A soft cost has to do with the purchasing costs that are intangible. These are costs that are not considered to be direct costs; they are indirect costs. Soft costs could include financial, banking, accounting, or a company’s legal costs. Unlike a hard cost which is easy to calculate, a soft is more difficult to quantify. This is the case, because soft costs are indirect costs which are also difficult to forecast, since its growth can continue succeeding a project’s completion.
Value Added Services
What are Value Added Services
Value added services have to do with services that are available at no cost, or at little cost, that promote a business primarily. Value added services are one of the ways that companies can deliver cost avoidance. Through value added services and goods, companies can avoid the incurment of future costs.
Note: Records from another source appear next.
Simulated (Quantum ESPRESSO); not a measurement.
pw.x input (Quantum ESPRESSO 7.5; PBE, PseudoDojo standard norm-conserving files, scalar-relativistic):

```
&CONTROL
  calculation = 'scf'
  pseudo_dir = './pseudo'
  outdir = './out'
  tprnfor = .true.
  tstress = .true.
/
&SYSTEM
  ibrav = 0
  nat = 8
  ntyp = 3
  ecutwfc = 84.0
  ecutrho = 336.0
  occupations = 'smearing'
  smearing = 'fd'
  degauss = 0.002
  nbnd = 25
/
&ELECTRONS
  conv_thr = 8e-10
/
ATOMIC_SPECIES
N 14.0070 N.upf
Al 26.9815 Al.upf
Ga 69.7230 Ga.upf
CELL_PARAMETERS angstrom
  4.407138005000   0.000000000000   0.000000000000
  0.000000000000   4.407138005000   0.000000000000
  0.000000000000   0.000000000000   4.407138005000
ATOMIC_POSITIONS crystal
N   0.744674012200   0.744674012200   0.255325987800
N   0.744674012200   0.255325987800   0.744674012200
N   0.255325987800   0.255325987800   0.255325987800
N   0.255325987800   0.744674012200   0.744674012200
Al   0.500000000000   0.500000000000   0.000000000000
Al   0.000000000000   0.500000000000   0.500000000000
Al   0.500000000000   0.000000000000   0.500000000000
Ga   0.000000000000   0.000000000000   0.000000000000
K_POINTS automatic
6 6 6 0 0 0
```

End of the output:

What are soft savings? By definition, a soft saving is the intangible benefit of continuous company improvement. Unlike in the case of a hard saving, a soft saving cannot be pointed to on an invoice, a receipt, or a financial record. Soft savings include both capacity enhancement and cost avoidance.
Examples of Soft Savings
- Capacity Enhancement Avoidance
- An increase in Workplace Safety
- Customer Satisfaction Increase
- Employee Satisfaction Increase
- Cash Flow Reduction
- Conformation to Law-Related Changes
- Need for Work Capital Reduction
What are Cost Savings?
Cost savings, also known as “hard savings,” have to do with any action that lowers investment, current spending, or debt levels. Cost savings are extremely beneficial to companies and organizations in regards to their finances. A company’s next year’s budget and financial statements should always include the amount of money that is saved through cost savings. Planned cost savings should be reflected in a company’s financial budget as well. Additionally, cost savings in comparison to prior periods should generally also be included in a company’s financial statements. This will ensure that companies are effectively measuring cost savings in regards to profit, throughout the years.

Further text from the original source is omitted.